Lecture 3: The Perceptron
Assumptions
- Binary classification (i.e. $y_i \in \{-1, +1\}$)
- Data is linearly separable
Classifier
$$
h(x_i) = sign(\vec{w}^\top \vec{x_i} + b)
$$
$b$ is the bias term (without the bias term, the hyperplane that $\vec{w}$ defines would always have to go through the origin).
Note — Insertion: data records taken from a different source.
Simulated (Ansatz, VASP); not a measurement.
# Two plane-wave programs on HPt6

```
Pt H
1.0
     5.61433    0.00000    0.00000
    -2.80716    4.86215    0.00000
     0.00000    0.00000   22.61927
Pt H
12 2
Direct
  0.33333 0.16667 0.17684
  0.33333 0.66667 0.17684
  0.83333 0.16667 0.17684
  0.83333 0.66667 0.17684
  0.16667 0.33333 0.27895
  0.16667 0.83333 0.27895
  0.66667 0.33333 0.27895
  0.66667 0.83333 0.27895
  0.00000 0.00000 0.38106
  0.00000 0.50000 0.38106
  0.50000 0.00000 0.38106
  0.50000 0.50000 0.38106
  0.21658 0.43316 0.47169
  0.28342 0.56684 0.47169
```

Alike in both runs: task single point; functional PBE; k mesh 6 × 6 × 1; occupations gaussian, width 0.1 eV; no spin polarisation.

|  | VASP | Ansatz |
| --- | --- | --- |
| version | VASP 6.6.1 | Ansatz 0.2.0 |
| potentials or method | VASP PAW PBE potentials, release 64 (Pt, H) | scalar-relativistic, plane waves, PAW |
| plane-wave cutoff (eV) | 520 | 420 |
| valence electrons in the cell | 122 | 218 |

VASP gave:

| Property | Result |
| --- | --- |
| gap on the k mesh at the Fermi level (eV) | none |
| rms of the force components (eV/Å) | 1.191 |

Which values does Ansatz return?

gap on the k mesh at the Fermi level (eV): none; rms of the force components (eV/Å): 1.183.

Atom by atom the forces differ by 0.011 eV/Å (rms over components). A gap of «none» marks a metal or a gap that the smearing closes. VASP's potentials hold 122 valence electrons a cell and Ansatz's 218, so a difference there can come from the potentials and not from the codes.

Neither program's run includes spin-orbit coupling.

Dealing with $b$ can be a pain, so we 'absorb' it into the feature vector $\vec{w}$ by adding one additional constant dimension.
Under this convention,
$$
\vec{x_i} \hspace{0.1in} \text{becomes} \hspace{0.1in} \begin{bmatrix} \vec{x_i} \\ 1 \end{bmatrix} \\
\vec{w} \hspace{0.1in} \text{becomes} \hspace{0.1in} \begin{bmatrix} \vec{w} \\ b \end{bmatrix} \\
$$
We can verify that
$$
\begin{bmatrix} \vec{x_i} \\ 1 \end{bmatrix} \cdot \begin{bmatrix} \vec{w} \\ b \end{bmatrix} = \vec{w}^\top \vec{x_i} + b
$$
Using this, we can simplify the above formulation of $h(x_i)$ to
$$
h(x_i) = sign(\vec{w}^\top \vec{x})
$$
Observation: Note that
$$
y_i(\vec{w}^\top \vec{x_i}) > 0 \Longleftrightarrow x_i \hspace{0.1in} \text{is classified correctly}
$$
where 'classified correctly' means that $x_i$ is on the correct side of the hyperplane defined by $\vec{w}$.
Also, note that the left side depends on $y_i \in \{-1, +1\}$ (it wouldn't work if, for example $y_i \in \{0, +1\}$).
Perceptron Algorithm
Now that we know what the $\vec{w}$ is supposed to do (defining a hyperplane the separates the data), let's look at how we can get such $\vec{w}$.
Perceptron Algorithm
Geometric Intuition
Below we can see that the point $\vec{x_i}$ is initially misclassified (left) by the hyperplane defined by $\vec{w_t}$ at time $t$.
The middle portion shows how the perceptron update changes $\vec{w_t}$ to $\vec{w_{t+1}}$.
Right shows that the point is no longer misclassified after the update.
Perceptron Convergence
Suppose that $\exists \vec{w}^*$ such that $y_i(\vec{w}^* \cdot \vec{x}) > 0 $ $\forall (\vec{x}_i, y_i) \in D$.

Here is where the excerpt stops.